Monday, 2 June 2014

First Landing on Possession Island


Day 14. Friday 24 January - Evening landing on Possession Island

We left Robertson Bay and rounded Cape Adare at 11.40 and continued southwards along the Adare Peninsula, towards the Possession Islands, where Henryk Bull’s expedition in 1895 set up a message post. 












In the bridge our Captain was keeping a close watch on our passage through the ice, breaking through the thin pancake ice when necessary.
A belt of pack ice could be seen to the west. 






Late in the afternoon Rodney briefed us on making a landing on Possession Island with its large colony of Adelie Penguins. There is some doubt as to which island is Possession and which is Foyn Island; as charts vary!
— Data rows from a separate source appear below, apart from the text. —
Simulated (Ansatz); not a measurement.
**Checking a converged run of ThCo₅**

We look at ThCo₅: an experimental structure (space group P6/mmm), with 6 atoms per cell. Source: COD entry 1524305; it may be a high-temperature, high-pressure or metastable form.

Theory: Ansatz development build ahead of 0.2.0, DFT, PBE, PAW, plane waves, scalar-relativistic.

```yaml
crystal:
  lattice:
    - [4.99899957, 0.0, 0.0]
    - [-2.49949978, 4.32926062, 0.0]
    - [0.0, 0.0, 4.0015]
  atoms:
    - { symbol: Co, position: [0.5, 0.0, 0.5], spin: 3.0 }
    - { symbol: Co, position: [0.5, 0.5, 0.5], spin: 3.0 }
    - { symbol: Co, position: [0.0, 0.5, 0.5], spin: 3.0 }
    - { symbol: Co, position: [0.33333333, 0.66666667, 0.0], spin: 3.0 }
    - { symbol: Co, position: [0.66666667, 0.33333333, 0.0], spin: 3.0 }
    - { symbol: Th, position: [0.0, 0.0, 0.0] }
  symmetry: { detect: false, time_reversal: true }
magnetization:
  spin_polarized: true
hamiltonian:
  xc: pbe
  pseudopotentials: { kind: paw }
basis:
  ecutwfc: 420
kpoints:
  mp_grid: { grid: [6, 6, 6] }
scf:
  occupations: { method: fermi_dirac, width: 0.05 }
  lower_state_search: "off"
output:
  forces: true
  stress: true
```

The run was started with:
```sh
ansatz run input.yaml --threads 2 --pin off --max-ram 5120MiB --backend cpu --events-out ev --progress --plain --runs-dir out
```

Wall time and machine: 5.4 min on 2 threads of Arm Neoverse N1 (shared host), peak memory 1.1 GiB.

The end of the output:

By 6pm two Zodiacs driven by Samuel and Katya, were shuttling us to a boulder beach on Possession Island with an interesting wet landing on the rounded shingle cobbles that rolled beneath our feet.


This was our first experience of the Adelie penguins at close quarters, with chicks at various stages of development amongst interesting volcanic landscape. 
Gaggles of chicks in various stages of moulting huddled together for protection while waiting for a parent to return with a feed of krill.









When the parent arrived, he or she set off running with one or two chicks in hot pursuit,  until the parent relented and regurgitated its crop-full. By that time hopefully any interloping chicks would have given up the chase.







Some late nesters were still gathering pebbles for their nest,
















and calling hopefully for a mate.


Apparently some pairings made this season, although they do not breed this season may get an early start for next season.


Chicks from these late nesters were unlikely to make it :(




Sadly, there was a lot of evidence of loss of life in the colony.


Ever curious about those strange other-two-legged creatures staring at us!

Cast high up on a beach ridge of the spit, was a wrecked wooden US landing craft still with its engine. This was lost from USS Edisto during a storm in the 1960’s and was rediscovered by Rodney in 1995.
We had a late but sumptuous dinner, with seafood chowder, venison on rice/pork belly followed by a gorgeous desert with Black Doris plums, crumble and ice cream (for the non-gluten free). 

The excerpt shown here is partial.